Mohammed's Successor Advances on Jerusalem
Friday, November 07, 2014 | David Lazarus
The Islamic State (ISIS) has announced that the Sinai Peninsula is now a caliphate, an Islamic state led by a supreme religious and political leader known as a caliph – i.e. "successor" – to Mohammed.
Reports around the Arab world are claiming that the establishment of a caliphate in the Sinai is the first step towards its “advance on Jerusalem.”
Egypt’s most active and notorious terror group, Ansar Bayt al-Maqdis, has sworn allegiance to ISIS in Sinai. “After trusting in Allah, we have decided to swear allegiance to the Emir (leader) of the faithful, Abu Bakr al-Baghdadi (leader of ISIS), Caliph of the Muslims in Syria and Iraq and in other countries,” the group said in a statement cited by Reuters.
ISIS has in turn called on the Egyptian jihadists to “destroy police checkpoints, fire RPG rockets at their rallying points and to show the world that Allah’s rule must be enforced.”
This under-reported jihadist insurgency has been brewing in the north-eastern corner of the Sinai bordering the Gaza Strip for several years. ISIS is now taking full advantage of the turmoil, which began brewing when Israel left Sinai in 1980, but escalated dramatically in July 2013 following the overthrow of Mohammed Morsi and his Muslim Brotherhood-controlled government in Cairo.
Despite denials by Egyptian officials, some sources say that as many as 5,000 Islamic militants have already infiltrated into the Sinai Peninsula. At the same time, Egyptian security sources estimate that up to 8,000 Egyptians are fighting abroad with militant groups such as ISIS and Al Qaeda.
Last month, when Sinai terrorists blew up 30 Egyptian soldiers along the Gaza border, Egyptian President Abdel-Fattah al-Sisi inaugurated a military operation targeting the jihadists. The crackdown has left at least 1,400 people dead and more than 15,000 jailed, according to Al Arabiya News.
The Egyptian government has also imposed a curfew and created a five-kilometer buffer zone along the Gaza-Egypt border, in the process evicting more than 600 families and demolishing hundreds of homes, which one official claimed lied on top of a series of tunnels that ran along the border with the Palestinian enclave.
Ansar Bayt al-Maqdis claimed in August that it had beheaded four Egyptians for providing Israel with intelligence leading to an air strike that killed three of its fighters. It posted footage of the killings on Twitter. Last month, Sinai residents said they had found a beheaded corpse bearing a note signed by the group, accusing the victim of being an Israeli spy.
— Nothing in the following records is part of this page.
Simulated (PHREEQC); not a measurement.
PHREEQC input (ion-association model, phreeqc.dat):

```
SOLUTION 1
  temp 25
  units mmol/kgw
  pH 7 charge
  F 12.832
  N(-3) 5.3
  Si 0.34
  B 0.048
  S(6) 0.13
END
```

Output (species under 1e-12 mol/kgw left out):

When former Egyptian President Hosni Mubarak was removed from office and the Muslim Brotherhood took over, security concerns prompted the Israelis to began building a security fence along the Sinai border. Separate from the fence that runs along the West Bank and which has successfully stopped infiltrations by suicide bombers, the new 233-kilometer security fence along the Sinai border, which was only recently completed, is sixteen feet high and includes barbed wire, surveillance cameras and radar.